Follow these steps to upload an already created package:

1. In the **ML Packages** page, click the **Upload zip file** button. The **Create New Package** page is displayed.
2. In the **Create New Package** page, enter a name for your package.
3. Click **Upload Package** to select the desired `.zip` file or drag & drop the package `.zip` file into the **Upload package** field.
4. (Optionally) Provide a clear description of the model.

The description is displayed while deploying a new skill based on this model, as well as on the **ML Packages** page.
5. Select the input type from the drop-down. The possible options are:
   * json
   * file
   * files
6. **Optional:** Enter a clear description of the input expected by the model.
7. **Optional:** Enter a clear description of the output returned by the model.

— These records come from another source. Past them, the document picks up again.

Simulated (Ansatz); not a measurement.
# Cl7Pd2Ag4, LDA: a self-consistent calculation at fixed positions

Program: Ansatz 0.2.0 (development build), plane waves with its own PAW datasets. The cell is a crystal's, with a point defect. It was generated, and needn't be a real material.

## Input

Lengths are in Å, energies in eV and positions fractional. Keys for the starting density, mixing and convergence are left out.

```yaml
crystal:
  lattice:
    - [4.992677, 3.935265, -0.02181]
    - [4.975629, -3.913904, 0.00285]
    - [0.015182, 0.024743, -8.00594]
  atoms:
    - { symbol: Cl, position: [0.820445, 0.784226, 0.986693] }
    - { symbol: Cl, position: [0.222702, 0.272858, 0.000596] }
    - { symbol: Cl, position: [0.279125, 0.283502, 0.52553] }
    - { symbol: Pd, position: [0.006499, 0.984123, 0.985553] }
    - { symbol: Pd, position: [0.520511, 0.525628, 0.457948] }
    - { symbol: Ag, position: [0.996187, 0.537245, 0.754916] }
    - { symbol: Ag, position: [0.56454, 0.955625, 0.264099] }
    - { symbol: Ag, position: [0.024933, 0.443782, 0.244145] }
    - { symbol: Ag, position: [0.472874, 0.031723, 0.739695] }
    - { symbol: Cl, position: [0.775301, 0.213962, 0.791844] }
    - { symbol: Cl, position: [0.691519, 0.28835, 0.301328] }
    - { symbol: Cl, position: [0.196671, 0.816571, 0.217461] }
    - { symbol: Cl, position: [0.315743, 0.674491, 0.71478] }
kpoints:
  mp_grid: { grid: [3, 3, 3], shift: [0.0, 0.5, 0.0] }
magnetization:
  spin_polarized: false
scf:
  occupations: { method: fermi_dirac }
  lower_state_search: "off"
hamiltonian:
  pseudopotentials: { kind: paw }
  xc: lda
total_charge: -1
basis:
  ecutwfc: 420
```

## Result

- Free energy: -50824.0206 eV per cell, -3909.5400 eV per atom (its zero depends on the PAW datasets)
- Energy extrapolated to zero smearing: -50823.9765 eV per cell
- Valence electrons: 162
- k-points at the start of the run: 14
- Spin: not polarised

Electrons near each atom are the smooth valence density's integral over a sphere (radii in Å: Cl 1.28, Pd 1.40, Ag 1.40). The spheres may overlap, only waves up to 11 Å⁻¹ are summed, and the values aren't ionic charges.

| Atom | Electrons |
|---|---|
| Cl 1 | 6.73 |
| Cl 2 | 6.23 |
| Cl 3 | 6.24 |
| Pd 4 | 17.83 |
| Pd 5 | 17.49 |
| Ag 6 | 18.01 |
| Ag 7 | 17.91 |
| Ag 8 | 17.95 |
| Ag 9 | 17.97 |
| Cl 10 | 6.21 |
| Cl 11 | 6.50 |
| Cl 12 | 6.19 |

These descriptions are visible to RPA developers using the ML Skill Activity in UiPath Studio. As a good practice, we recommended showing an example of the input and output formats to facilitate communication between data scientists and developers.

8. Select the development language of the model from the drop-down. The possible options are:
   * Python 3.7
   * Python 3.8
   * Python 3.8 OpenCV

9. Select whether the machine learning model requires a **GPU**, by default it is set to No. This information is surfaced as a suggestion to when a skill is created from this package.

10. Select whether to **enable training** for your model. This is what happens if you enabled it:
    * The package can be used in any pipeline.
    * The validation step checks if the **train.py** file is implemented in the package, otherwise, the validation fails.
    
11. Click **Create** to upload the package or **Cancel** to abort the process. The **Create New Package** window is closed and the package is uploaded and displayed along with its details in the **ML Packages > [ML Package Name]** page. It may take a few minutes before your upload is propagated.